Importance of PBDEs
Polybrominated diphenyl ethers are a group of brominated flame retardants used primarily as additives in various plastics and polymers. Due to their widespread use as well as their tendency to leach from the polymer matrices, PBDEs have become a major class of environmental pollutants. The ability to bio-accumulate and the structural similarities to PCBs have led to concern over the possible health effects of PBDE exposure.
Challenges for Analysis
As with PCBs, the separation and identification of PBDE congeners and related metabolites present a significant analytical challenge due to the co-elution of compounds and nearly identical mass spectra. The traditional approach of using C13 labeled compounds has been successfully utilized for both internal standard quantification, and as an internal standard for calculating relative retention indices. However, this approach is expensive and cannot be used with electron capture detector methods.
A less expensive and more versatile approach to the problem is the synthesis and use of mono and di-fluorinated analogs of the native BDEs.
Advantages of FBDEs
These compounds offer several advantages over the C13 labeled counterparts:
- They are more cost-effective
- They can be used with electron capture detection
- They add 18/36 mass units resulting in fewer problems with co-elution
- They have been shown to provide improved precision in PBDE analyses
These attributes are pertinent whether the FBDEs are used for quantitative analysis, or as markers to calculate relative retention indices. Figure 1 illustrates the usefulness of using the fluorinated analog to avoid the co-elution between the native BDE and the C13 labeled internal standard.
Elution times which are independent of the native analogs enable the analyst to calculate relative retention data which provide more accurate identifications within congener mixes.

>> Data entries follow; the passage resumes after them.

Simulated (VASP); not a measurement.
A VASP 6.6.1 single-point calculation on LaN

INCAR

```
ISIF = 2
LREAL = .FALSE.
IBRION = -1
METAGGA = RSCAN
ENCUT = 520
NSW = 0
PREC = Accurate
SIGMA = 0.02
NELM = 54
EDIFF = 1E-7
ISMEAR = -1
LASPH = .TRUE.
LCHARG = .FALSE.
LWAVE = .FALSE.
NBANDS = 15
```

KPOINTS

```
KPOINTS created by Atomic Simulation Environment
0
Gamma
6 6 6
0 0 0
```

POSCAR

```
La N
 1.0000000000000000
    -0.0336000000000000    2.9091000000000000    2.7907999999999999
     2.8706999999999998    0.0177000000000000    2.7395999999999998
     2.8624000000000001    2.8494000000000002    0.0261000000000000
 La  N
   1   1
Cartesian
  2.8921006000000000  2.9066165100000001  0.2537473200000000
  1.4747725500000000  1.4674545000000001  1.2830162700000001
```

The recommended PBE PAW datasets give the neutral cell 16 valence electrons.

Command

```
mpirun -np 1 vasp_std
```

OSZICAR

Figure 2 shows a separation of all 42 TetrabromoBDE’s on a MS-5 GC column. There are only 25 chromatographic peaks present which indicates a number of co-elutions. However, all 42 homologs can be identified through the use of relative retention data calculated for two different selectivity GC columns. The mass spectral differences between the fluorinated and native BDEs makes them excellent choices as brackets for the native compounds.
The number and variety of FBDEs also make them a logical and cost effective choice when analyzing realworld samples for BDEs. Compounds having from one to nine bromine substitutions are available to help with any analytical challenge.